Monday, Jun. 22, 1959

Making Striking Cheap

"This decision will force an employer, in effect, to finance a strike against himself through providing company-wide strike benefits." So said Ford Motor Co.'s Vice President John Bugas, commenting on a Michigan State Supreme Court decision which the U.S. Supreme Court declined to review last week. What the Michigan court decision did was to repeal a longstanding rule that functionally integrated plants are all part of the same establishment. Hereafter, employers may be taxed to pay unemployment compensation even when the union strikes a plant on which the whole company operation depends for an essential part.

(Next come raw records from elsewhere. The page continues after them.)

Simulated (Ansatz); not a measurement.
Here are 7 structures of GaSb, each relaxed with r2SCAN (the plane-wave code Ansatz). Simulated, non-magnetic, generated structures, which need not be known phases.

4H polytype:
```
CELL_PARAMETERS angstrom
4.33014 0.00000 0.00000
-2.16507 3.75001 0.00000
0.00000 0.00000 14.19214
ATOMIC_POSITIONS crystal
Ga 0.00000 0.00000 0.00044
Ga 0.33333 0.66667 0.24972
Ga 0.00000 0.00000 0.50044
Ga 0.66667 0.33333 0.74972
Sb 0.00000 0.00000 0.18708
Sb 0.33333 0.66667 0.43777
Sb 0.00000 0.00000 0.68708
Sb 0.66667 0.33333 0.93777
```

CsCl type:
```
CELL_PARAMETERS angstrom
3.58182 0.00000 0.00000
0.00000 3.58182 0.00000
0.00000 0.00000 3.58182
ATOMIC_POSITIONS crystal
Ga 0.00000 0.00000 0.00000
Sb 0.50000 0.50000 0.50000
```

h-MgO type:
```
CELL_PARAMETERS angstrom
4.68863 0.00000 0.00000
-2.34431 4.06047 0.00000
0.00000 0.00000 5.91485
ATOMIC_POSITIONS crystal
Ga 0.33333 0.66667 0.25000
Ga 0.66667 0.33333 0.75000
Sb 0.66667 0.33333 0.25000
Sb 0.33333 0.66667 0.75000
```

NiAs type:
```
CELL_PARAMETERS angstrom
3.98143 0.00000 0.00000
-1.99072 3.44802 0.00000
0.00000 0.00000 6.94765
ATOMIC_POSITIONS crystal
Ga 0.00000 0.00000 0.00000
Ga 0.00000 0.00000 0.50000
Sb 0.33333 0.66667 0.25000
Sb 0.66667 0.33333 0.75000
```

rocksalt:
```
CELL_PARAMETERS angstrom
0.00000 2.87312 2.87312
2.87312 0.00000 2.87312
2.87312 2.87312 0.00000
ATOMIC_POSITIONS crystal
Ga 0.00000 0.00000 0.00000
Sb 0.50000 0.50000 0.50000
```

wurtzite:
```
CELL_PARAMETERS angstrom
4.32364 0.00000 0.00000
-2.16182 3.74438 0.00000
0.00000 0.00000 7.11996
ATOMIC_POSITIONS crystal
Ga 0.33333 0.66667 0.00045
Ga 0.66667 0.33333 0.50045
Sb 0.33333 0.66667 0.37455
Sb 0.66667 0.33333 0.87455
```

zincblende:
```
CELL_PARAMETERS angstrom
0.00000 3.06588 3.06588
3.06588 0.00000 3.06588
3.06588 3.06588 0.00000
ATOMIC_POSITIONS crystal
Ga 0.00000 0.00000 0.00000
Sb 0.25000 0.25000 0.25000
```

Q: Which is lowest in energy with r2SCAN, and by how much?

The case grew out of a United Auto Workers' strike at Ford's Canton, Ohio castings plant in 1953. Seeking a reason for reopening a five-year wage contract, the U.A.W. claimed a safety violation at Canton, then the supplier of all the rear axle shafts used in Ford cars and trucks. The U.A.W. held the unionists out five weeks, forcing Ford to shut down across the nation, grant the union a big pension fund increase. The Michigan Employment Security Commission ruled that the Michigan workers were involved in the Canton strike and so were ineligible for unemployment pay. A circuit court upheld the commission. But last January the state's highest court reversed the ruling, ordered the commission to pay Ford employees about $1,000,000 in benefits. Author of the majority opinion was Associate Justice George Edwards, 44, onetime U.A.W. employee (director of education and welfare). To the surprise of Michigan lawyers, Edwards did not disqualify himself, although another associate justice, Thomas M. Kavanagh, state attorney general when the case got into court, did.

To Ford and other automakers, the Michigan decision means that hereafter, when the union strikes a key production plant, the employers will have to pay the bulk of the strike benefits, except at the establishment actually on strike. Under the law, each company is liable for benefits paid to its employees. When its balance is drawn down, its payroll taxes go up until the proper reserve is established. In any future strike on the Canton pattern, said a Ford spokesman last week, the company must figure on paying $3,000,000 a week to U.A.W. members on top of the loss of sales.